The debate of Science versus Arts and which one outwits the other is an eternal one. If science is about the fact, art is about fiction and beauty. If Science delves into the world and beyond, Arts is about searching within. Science lacks the capacity of the arts- concern for the individual experience and to search for its human meaning. The humanities and science in our time present an issue of this sort. The bridge the gap of the distinction between these two forms of knowledge and understanding and their relationship to one another is of long-standing. However, Sunil Sunkara has been successful in combining the intricacies of the arts with the knowledge of science. He is an artistic scientist who has the best of both worlds.
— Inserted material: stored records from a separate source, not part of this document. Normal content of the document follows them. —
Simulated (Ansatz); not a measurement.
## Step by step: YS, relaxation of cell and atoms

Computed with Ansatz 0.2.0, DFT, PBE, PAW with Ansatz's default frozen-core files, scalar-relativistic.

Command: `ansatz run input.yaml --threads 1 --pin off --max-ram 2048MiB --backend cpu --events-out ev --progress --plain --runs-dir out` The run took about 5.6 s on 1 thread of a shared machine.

Sunil Sunkara is a Scientist, Chemical Engineer, Founder and volunteer to many cultural initiatives and most importantly a Professional Kathak Dancer. He has performed in various shows across India and abroad and been an active promoter of Indian art across the world. The team at Eureka Moment sat down with Sunil to know more about his journey of the beautiful amalgamation of the two disciplines. Here are the excerpts of the interview.
As a classical dancer, we are used to failure. Today we find a lot of students who are worried about failure, as a classical dancer we get tuned to it that it’s okay to fail as long as you pick yourself up and move on. – Sunil Sunkara
Q: Being both, an artist and a scientist what is your perspective about Indian dance forms?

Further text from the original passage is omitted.